Mexican Drug Violence Affects Golf


The alarming increase in the number of deaths related to warring Mexican drug cartels has hit home in golf.

On Monday, the LPGA Tour confirmed it has canceled the 2011 Tres Marias Championship in Morelia, saying players in the tournament would be at risk due to heightened drug-related violence in the area.

The event was slated to be held April 21-24. With the cancelation (the event is tentatively slated to return in 2012), there's now a three-week gap in April between the LPGA Tour's Kraft Nabisco and the Avnet LPGA Classic in Mobile, Ala.

"This week we decided officially to postpone it," LPGA Tour commissioner Whan said during the recent PGA Merchandise Show in Orlando.
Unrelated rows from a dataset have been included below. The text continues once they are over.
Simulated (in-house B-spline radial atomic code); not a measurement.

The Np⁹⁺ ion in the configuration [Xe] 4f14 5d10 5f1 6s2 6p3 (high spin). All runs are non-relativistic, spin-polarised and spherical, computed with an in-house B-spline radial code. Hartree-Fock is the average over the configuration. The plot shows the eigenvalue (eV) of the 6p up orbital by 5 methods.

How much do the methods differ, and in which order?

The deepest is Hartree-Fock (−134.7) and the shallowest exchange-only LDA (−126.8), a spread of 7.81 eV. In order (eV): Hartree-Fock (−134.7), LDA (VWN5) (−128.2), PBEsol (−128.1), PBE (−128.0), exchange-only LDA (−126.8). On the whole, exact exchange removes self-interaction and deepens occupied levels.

Whan remarked that the recent violence at a Morelia soccer match in which gunmen killed seven people was as an example of the ongoing dangers the golfers might face in this part of Mexico.

"As a father, I couldn't say to other fathers, 'Your daughter should go to Morelia,' " Whan added. "I feel the pressure of playing, but another pressure . . . I never want to succumb to . . . is making a dumb decision to put lives in jeopardy."

The LPGA's contract with the tournament goes through next year, but an official said the tour would need to see significant improvement in personal safety in the area before it would return.

Morelia, the state capital of Michoacan, is one of many sections of Mexico that have been wracked by bloodshed from warring drug cartels. In 2010 alone, over 11,000 people were killed in drug-related violence.